Re: Compliant Tailoring of Normalisation for the Unicode Collation Algorithm

From: Markus Scherer <>
Date: Thu, 17 May 2012 13:39:08 -0700

On Thu, May 17, 2012 at 1:02 PM, Richard Wordingham <> wrote:

> As x = 0F71, we also need the
> contractions of x+0F73 (or x+0F71+0F72) with 0F72, 0F74 and 0F80 to
> give the pair of long vowels. We don't need to worry about
> <x+0F73,0F73> because that is not FCD.

I am not following.

Given contractions

0F71+0F71 (needed as a prefix of the next one)

what other contractions do we need to add to avoid which problem?

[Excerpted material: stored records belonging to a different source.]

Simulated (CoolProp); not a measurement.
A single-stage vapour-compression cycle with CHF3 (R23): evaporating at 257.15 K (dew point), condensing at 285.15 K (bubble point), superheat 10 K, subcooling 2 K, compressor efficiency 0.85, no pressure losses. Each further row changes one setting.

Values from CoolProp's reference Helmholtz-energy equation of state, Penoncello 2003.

At least this is not an infinite sequence of contractions, unlike my
> hypothetical example of a contraction for combining circumflex + g. For
> that, I think the solution is to decompose anything containing a
> trailing combining circumflex.

In principle, you are right. However, such a contraction is such a weird
case that I think we could just forbid it. That is, forbid a set of
contractions that would cause us to add infinite overlap contractions.

I know of only one contraction in DUCET+CLDR that contracts a non-starter
plus a starter (1037+1038 = Myanmar signs dot below [ccc=7] + visarga), and
this contraction does not overlap with any decomposition mapping.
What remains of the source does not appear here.